Voc max of the MPPT TS 45 is 150 V. That means that you can generally get away with a string that is about 125 Voc at STC (standard conditions, as reported on the datasheet), but it depends on the actual temperatures you may see. That usually equates to 3 x 60 cell panels or 2 x 72 cell panels. In some warmer locations, a 3rd 72 cell will work, but not if you are in the 20's. You don't want to get too close to the limit... as J.P.M. has pointed out in other threads, the surface temperature of the array in the morning could actually be less than ambient temp, with open exposure to a cold night sky.

The first 90 minutes of the day is the most dangerous time for voltage damage to the CC. Full voltage is generated with only a little bit of sunlight, and that is the coldest time.


Yes, with 450 W instead of 300 W, you'll be capable of generating 150% more power for every moment that you haven't maxed out at 30 A, and extending the amount of time you are capable of generating the full 30 A. I'd argue that 60 cell 260-280 W panels are the most cost effective to build around with today's panels... < 250 W panels take the same amount of space, don't really give you any more design flexibility, and aren't usually any cheaper per watt. 72 cell panels are worth considering if they fit better in the space, but usually they are more limiting for your design options.

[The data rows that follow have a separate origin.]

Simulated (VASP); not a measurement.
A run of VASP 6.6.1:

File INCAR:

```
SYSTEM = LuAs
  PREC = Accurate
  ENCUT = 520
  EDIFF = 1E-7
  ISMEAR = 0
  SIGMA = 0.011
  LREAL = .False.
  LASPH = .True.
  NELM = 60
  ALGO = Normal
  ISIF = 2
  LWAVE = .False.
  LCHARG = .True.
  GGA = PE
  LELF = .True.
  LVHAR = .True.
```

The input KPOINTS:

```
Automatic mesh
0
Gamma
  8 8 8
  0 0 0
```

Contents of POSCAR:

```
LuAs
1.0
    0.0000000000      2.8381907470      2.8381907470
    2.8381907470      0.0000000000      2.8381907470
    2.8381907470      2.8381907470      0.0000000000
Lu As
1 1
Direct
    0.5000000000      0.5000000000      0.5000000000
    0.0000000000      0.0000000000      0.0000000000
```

Not in an RV forum. But to be clear, I'm *NOT* talking about grid tied or large scale off-grid systems, just RV solar.

I'd suggest the part about "nothing in the solar world" may refer to more than 12 Volt systems.

Of course. But those are thousands of times safer than those plastic gas cans that people strap to their campers for generators.

And don't get me wrong, I'm not saying that the risk from a gas can isn't manageable, we've all carried them. But for someone who spends a good half his day talking about safety on this forum, you seem to be overlooking that massive risk pretty often, while recommending to people that they add that risk to their setups unnecessarily.

Me thinks RV's have gas tanks.

This thread is in the "12 V Solar for RV" section of the forum, so I think the risk profile is somewhat different than for rooftop grid tie systems. I think both Sunking and Wrybread are right to point out that the stored energy, be it in gas or batteries, requires serious attention to safety.

This has all drifted quite a way from the OP's questions, though.

I never said I haven't had a cloudy spell, and I never said that in 20 years that my batteries have never run low. Of course they have, especially when my batteries are at the end of their life, and especially before the era of inexpensive solar, MPPT charge controllers, cheap LEDs, and the internet. I don't miss the days of spending $450 for 75 watt panels, or having to buy LEDs in truck stops!

But I still didn't need a generator.

You talk as if we all have someone on life support in our RVs, and if there's a single outage over the course of years that person will die. It's an RV, there just isn't that kind of urgency to the situation. And if someone wants to use AC power to equalize their batteries there's usually far easier places to plug in than a generator.

Remember, we're talking about real world RV installs here, not theoretical installations. You seem to have a hard time remembering that.

If you've got several hundred volts in an RV install, I'd say you're doing it wrong.

Falling off the roof is of course a danger, but we don't need to climb on the roof very often, while the danger from a gas can exists whenever it's around.

I'd call the potential of getting zapped by several hundred Volts and then falling off a roof as somewhat comparable in terms of danger.

Well Wrybread you are the only person on the planet who has never had a cloudy spell. Unfortunately for the rest of us have cloudy spells and without a genny or battery isolator are forced to shut down and wait a few days to recharge the batteries. You really expect anyone to believe your fairy tales? You gotta be pretty gullible to believe you have been doing this for 20 years and never had a cloudy spell and batteries that never get discharged to the point you went dark. Or never needed to EQ the batteries. You are are full of chit. You might fool a few folks with no knowledge of solar and batteries, but not folks in the biz, educated, with knowledge and real experience.

Small point: I have creature comforts! I'm *not* living as basically as possible. As the expression goes "any fool can be uncomfortable". I'm running multiple computers pretty much all day and much of the night, a lot of lights all night, music, heat, charging lots of devices, and I even power my fridge off electricity part time. Whatever I want, I hardly give a thought to power. Just common sense simple optimizations like switching to LEDs, no microwave, no electric coffee maker. If someone needs a lot of heat consider a Buddy heater or something similar that doesn't have a heinously inefficient fan (most are around 80 watts).

And by the way I'm far from the only one who noticed that with some optimizations they don't need a generator. Most of the people I know who installed decent solar systems have ditched their gennies, or just never use the thing anymore.

Then there's no stinky, noisy and flaky generator running all the time.

And, on the subject of safety, there's nothing in the solar world that comes close to the danger of hauling around gas cans for a generator.

Unfortunately most people (or significant others) want AC because they are too hot. So unlike you (who I admire living as basic as possible) a genny is a necessary evil and IMO can come in handy if needed when the batteries are low and you have no other way to charge them. It does happen sometimes to us less fortunate people that need creature comforts.